MonetDBLite-R icon indicating copy to clipboard operation
MonetDBLite-R copied to clipboard

MonetDBLite removed from CRAN

Open KnutJaegersberg opened this issue 5 years ago • 15 comments

MonetDBLite removed from CRAN - do some dependencies have check issues or something?

KnutJaegersberg avatar Apr 22 '19 07:04 KnutJaegersberg

I would like to know about this issue as well. My R package depends on MonetDBLite and it's quite unfortunate to suddenly realise that people can't install it due to MonetDBLite sudden disappearance to nowhere. Is it possible to somehow help so the solution will be up quickly?

vadimnazarov avatar Apr 26 '19 14:04 vadimnazarov

Any updates?

vadimnazarov avatar May 06 '19 17:05 vadimnazarov

@vadimnazarov I understand that the continued changes needed to track the MonetDB codebase (while keeping step with CRAN's changing requirements for checks) have led @hannesmuehleisen and team to develop a new database package at https://github.com/cwida/duckdb which promises several improvements over MonetDBLite. Hannes can no doubt provide more details but meanwhile you might want to keep an eye on duckdb or take it for a spin! Hopefully it will be on CRAN soon.

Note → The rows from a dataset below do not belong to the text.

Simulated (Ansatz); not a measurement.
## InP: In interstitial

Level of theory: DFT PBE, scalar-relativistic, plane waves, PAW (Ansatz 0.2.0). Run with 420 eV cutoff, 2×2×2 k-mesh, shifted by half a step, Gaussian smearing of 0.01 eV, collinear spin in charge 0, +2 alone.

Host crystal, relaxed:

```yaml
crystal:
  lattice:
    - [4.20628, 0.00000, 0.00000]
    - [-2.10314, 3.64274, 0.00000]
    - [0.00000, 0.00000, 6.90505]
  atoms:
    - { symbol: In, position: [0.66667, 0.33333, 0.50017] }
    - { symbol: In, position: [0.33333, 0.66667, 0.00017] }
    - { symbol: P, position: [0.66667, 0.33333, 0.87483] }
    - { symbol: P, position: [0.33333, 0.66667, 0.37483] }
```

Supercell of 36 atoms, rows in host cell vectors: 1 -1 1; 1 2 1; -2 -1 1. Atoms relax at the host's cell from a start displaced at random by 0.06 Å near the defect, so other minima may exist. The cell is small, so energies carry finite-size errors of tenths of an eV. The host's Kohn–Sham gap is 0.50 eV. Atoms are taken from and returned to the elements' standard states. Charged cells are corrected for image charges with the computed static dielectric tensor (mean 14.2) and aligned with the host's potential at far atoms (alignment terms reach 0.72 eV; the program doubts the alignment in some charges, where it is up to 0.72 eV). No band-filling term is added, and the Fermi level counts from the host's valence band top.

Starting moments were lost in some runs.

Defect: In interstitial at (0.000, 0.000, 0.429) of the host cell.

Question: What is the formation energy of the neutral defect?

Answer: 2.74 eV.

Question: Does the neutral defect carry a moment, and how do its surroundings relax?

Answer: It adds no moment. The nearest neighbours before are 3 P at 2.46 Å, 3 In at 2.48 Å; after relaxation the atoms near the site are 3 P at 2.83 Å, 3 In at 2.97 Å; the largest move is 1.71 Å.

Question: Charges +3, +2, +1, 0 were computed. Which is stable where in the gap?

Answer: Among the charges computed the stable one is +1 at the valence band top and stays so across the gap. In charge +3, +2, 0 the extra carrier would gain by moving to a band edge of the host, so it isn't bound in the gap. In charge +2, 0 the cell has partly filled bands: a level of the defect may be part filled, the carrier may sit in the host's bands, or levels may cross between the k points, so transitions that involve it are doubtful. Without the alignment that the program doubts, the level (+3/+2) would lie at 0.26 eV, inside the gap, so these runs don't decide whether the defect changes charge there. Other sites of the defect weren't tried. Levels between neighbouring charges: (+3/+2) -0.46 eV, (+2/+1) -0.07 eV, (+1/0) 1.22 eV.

cboettig avatar May 08 '19 18:05 cboettig

I see, thank you for notifying! So did I understand you correctly: there will be no MonetDB for R, but MonetDB itself will live and thrive?

vadimnazarov avatar May 08 '19 18:05 vadimnazarov

MonetDB itself will live on, yes. Thanks @cboettig for the explanation here.

hannes avatar May 10 '19 11:05 hannes

Got it, thank you! Can't wait for the duckdb on CRAN. On the side note - will there be any workaround to use MonetDB from R? What to do if I want to connect to the existing MonetDB database, and don't use the embedded database?

vadimnazarov avatar May 10 '19 11:05 vadimnazarov

I think we all need a word about this because several packages now depend on MonetDBLite and it was becoming a standard for data analysis on R (see all the examples of https://github.com/ajdamico/asdfree). In my case, I was using MonetDBLite on Python and R on a Windows platform. Also, I was using MonetDBLite not only as an embedded database but also to connect to a MonetDB Server database. So you can imagine my surprise when I updated to R 3.6 and discovered that MonetDBLite was not in CRAN anymore. Now I really don't know what features will remain in this new package and what features will be drop forever.

palmaresk8 avatar May 24 '19 14:05 palmaresk8

I too want to express some disappointment that MonetDBLite is going away. At the same time, I'm very appreciative of those who have the skills and dedication to work on open source projects like this. Not having those skills, I can only imagine the effort it takes to maintain MonetDBLite.

The duckdb project does look exciting. Will it be as fast as MonetDBLite?

MonetDBLite and dplyr have become my preferred method for working with a dataset that's ~1.7 GB in size (just over 3 million rows and 91 columns). Even when I just want to load the whole thing into memory, I've found nothing faster than MonetDBLite (this includes vroom, data.table's fread(), and the fst package).

And for query-like data manipulations, using dplyr with MonetDBLite on disk is faster for many things than using dplyr with the data in memory. I'm also a huge fan of data.table. It's just slightly faster than MonetDBLite for the things I do.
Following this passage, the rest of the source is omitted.